In an earlier post, Revising By Grammar, we looked at the construction of the opening and closing sentences of a short descriptive paragraph. The writer, a student of mine, succeeded in capturing some fine images from her memory of a trip years ago to Thailand. As is ever the case with first drafts though, discoveries can be dusted and fitted together with some finer grammatical tools. Here’s her paragraph again:
Three Hill Tribe men and a pregnant pig stood up to their knees in thick sludge that seemed like quicksand. The men had dark leathery skin, long unkempt hair, dark stained teeth, and wore tattered clothes. They communicated by hand gestures and a language I could not understand. But, from what I could see, was that their goal was to get that pig out of the mud and in the line of Hill Tribe people headed to the base of the mountain; the open market.
Let’s look at the second sentence. We can classify it as a compound sentence because it comprises two independent clauses, men had and men wore. The subject of the second clause has been omitted, asking the reader to supply what can be easily understood: the subject of the first clause, men, should also stand as the subject of the verb in the second clause, wore. This omission of a word which is otherwise logically and grammatically necessary is called ellipsis, and it is a good way to establish a more casual tone to a narrative; it’s a regular feature of our conversational voice. And because a good distance separates the first verb had from this second elliptical clause, the comma before and is a good idea too. I might get an argument about that (some might construe this as a simple sentence with a compound predicate, in which case there would be no comma), but I’d need some convincing.
Now if we stay with this second sentence and look more closely at its construction, the first verb, had, has three direct objects: dark leather skin, long unkempt hair, and dark stained teeth. Each of these three elements follows the same pattern: two adjectives + noun, instancing a style called (somewhat grandly) triadic parallelism. That means that the reader is invited to fall into a rhythm or cadence that continues three times, long enough for the ideas to appear in a significant shape before our attention. But watch what happens when the writer appends that second clause. Read the sentence again and stop at the word teeth. Then read it one more time as it was written. The four words and wore tattered clothes break the rhythm, and with that the smooth logical presentation of the three things the men had.
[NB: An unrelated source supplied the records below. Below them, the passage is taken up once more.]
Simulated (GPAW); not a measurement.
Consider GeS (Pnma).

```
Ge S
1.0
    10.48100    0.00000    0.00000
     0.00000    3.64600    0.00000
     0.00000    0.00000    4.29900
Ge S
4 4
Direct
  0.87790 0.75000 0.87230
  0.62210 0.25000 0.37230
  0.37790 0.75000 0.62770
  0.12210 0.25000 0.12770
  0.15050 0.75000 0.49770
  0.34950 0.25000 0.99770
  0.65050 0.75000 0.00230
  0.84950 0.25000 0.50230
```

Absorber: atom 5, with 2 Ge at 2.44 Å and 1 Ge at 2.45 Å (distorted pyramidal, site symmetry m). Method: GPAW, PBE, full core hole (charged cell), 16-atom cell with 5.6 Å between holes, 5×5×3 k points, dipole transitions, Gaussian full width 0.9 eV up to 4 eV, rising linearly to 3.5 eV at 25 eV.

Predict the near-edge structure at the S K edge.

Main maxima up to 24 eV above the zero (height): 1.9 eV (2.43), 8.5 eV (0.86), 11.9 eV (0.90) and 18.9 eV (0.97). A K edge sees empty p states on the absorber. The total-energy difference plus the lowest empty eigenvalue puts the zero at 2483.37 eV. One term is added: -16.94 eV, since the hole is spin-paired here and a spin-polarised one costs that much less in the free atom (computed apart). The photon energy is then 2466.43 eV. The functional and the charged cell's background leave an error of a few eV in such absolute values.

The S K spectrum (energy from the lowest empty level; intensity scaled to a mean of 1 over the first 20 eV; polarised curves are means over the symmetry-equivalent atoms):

There is a way to correct this misalignment, and it involves looking at the very next sentence. This third sentence, like the second, is describing the men, so the two are related by function or intent. That gives us a way to see, then, that we can move the last element of the second sentence, that second elliptical clause, into the third sentence: The men had dark leathery skin, long unkempt hair, and dark stained teeth. They wore tattered clothes and communicated by hand gestures and a language I could not understand. Then, why not combine the two into one longer, balanced sentence: The men had dark leathery skin, long unkempt hair, and dark stained teeth; they wore tattered clothes and communicated by hand gestures and a language I could not understand. And, one step further: if we recognize that the men’s hand gestures were in fact the language the narrator could not understand, we can make that last clause appositional: The men had dark leathery skin, long unkempt hair, and dark stained teeth; they wore tattered clothes and communicated by hand gestures, a language I could not understand.
Once again, exactly what we have to say is presented by the structure of our sentences—the exact structure. Rewriting clauses as phrases, combining sentences, changing punctuation—all of this hones and sharpens the first images we discover about an idea or experience we want to communicate. The only real mistake we can make is to believe that our first draft is the final draft. Almost never.